How many times have you walked into an office area and heard nothing but the clicking of fingers on keyboards and seen only the tops of people’s heads? Can you visualize the people that you send emails to? Do you regularly answer emails on your phone?
Think about the last time you were at a restaurant and walked by a table where people were on their phones texting, surfing, or playing a game and not interacting with others at their table. The use of cellphones during events with friends and family has become so prolific that a game has been developed to encourage interaction at the dinner table. There is only one rule for this game: everyone is required to put their cell phones in the middle of the table, and the first person to grab his or her phone has to pay for the entire check. Initiating something like this at the office may help increase communication.

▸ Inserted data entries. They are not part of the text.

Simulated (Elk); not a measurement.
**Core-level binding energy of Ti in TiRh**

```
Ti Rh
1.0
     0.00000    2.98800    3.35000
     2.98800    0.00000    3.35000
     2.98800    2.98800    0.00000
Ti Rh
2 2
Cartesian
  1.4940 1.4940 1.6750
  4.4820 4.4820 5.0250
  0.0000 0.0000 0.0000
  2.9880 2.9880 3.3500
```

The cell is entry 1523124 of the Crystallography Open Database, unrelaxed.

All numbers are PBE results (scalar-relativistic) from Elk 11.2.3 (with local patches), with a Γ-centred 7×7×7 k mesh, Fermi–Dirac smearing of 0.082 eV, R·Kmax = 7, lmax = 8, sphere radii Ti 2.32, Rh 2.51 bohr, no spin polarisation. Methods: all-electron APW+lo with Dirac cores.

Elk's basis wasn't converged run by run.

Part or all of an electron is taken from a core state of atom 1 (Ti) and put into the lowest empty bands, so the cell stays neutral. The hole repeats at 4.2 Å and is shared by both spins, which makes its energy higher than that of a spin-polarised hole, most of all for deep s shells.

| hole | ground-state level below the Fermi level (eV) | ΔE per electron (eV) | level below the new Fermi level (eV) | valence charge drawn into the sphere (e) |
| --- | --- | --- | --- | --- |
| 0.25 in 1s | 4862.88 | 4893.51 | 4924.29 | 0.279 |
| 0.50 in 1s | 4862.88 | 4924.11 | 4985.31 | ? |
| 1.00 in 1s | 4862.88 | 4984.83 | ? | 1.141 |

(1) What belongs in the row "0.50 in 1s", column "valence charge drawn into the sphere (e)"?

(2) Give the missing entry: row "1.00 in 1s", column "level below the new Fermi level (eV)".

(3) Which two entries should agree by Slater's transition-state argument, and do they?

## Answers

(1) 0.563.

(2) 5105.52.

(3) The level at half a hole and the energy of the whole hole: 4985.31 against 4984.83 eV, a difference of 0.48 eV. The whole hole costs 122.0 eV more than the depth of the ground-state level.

Do an experiment at work: pick one day when no one in your area, department, or business is allowed to send internal emails. You will probably notice an immediate change in the quality of your communication; emotions and gestures that would be difficult to convey in email will be readily apparent in person. It may be an adjustment to get up and seek others out, but given time you will appreciate the immediate satisfaction you get by simply asking someone a question or receiving feedback face-to-face. No more being inundated with incessant email questions that clutter up your inbox and decrease productivity (read more on our past blog “You’ve got mail”).
An article from earlier this year details how an Australian media agency, Atomic 212, has eliminated all internal emails. The exception to that rule is for scheduling and inviting people to meetings using the Calendar tool. The agency’s next step will be to limit external emails to clients. Here is how the policy works for them.
At our office, we have an unwritten rule when it comes to email communication. If it takes more than three emails to answer a question or resolve an issue, we pick up the phone and call, or walk over to the colleague’s desk and have a conversation. In addition, doing a comment resolution session at a client’s site, making a ‘house call,’ allows for a more efficient and complete resolution to questions in a document. Not only do we increase productivity by visiting with the client, but in-person meetings allow us to observe body language and develop a better understanding of who our clients are and what they are looking for. The value of a face-to-face meeting cannot be overstated; by understanding our clients’ needs we can tailor our services to meet their requirements and establish long-term relationships that are beneficial to both parties.
In our business, we know that creating a document or a suite of documents is an interactive process. While some steps in the process can be completed by email, others are better accomplished face‑to‑face. It’s important to be aware that virtual client interaction is no substitute for meeting in person.